“Entrepreneurship is Living a few years of your Life like most people won’t,
So that you can Spend the rest of your Life like most people can’t.”

Entrepreneurship always comes with an element of risk, which is what most parents fear. But even with 90% of startups failing commercially, the entire process of becoming an entrepreneur ensures that students who embark on this journey early in life, end up with the latest industry skills, knowledge and experience, which makes them highly employable graduates.
Our current education system teaches students the history and theory of engineering but does not really train them to engineer a real product or solve a real-world problem. From Class 8th to 4thyear of engineering, our computer science students are mostly reversing a string or printing Fibonacci series in their computer labs, while with each passing technological revolution, their counterparts in the United States are building companies like Apple, Microsoft, Google, and Facebook.

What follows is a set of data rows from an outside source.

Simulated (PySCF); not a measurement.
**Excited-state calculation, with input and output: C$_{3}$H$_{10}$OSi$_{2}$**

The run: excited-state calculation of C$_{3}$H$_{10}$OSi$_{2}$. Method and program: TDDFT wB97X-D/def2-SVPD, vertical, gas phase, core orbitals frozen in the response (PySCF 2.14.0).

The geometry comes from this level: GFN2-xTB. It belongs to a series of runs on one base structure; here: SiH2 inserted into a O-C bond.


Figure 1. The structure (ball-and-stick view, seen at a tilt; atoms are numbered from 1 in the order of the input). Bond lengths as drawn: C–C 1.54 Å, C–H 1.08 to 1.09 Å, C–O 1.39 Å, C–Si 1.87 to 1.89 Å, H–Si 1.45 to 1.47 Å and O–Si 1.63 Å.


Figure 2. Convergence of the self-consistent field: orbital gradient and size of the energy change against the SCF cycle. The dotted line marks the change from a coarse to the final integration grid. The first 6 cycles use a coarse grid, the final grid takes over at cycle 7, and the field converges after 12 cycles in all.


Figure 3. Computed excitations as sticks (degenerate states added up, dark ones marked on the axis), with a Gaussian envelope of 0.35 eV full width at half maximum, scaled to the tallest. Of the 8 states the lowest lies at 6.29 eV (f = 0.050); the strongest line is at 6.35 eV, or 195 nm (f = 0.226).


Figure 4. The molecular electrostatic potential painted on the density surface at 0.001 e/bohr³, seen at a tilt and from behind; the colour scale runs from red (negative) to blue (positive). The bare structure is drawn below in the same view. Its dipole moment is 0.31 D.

It has been a common notion among Indians to find jobs preferably in the government sector because of the job security it provides or else moves to the corporates, though this mindset is changing with time rapidly. It’s not easy for any government to create jobs at such a large scale considering the existing working population and the next generation coming in.
Several Enterprises started life as small campus startups set up by young students in their twenties. Well, India can also be the birthplace of such an enterprise because we are in the cusp of a student startup revolution. Now the time for students to think seriously about being a job creator rather than a job seeker and encourage people to become job creators, not job seekers.
It’s positive news for the country that today’s youth want to become entrepreneurs and it is evident from the last year’s start-up data which tells that more than 1200 new start-ups came up from last year taking the total to 7200. Though these are positive signs going ahead for the country we are still far away from our goals.
Thus, we need to overhaul the system of job seeking and encourage students to become job creators. They should be taught to take risks, challenges, and innovate as opposed to just lookout for a steady job. Job creators are going to be a great asset and will decide the country’s fortune in times to come.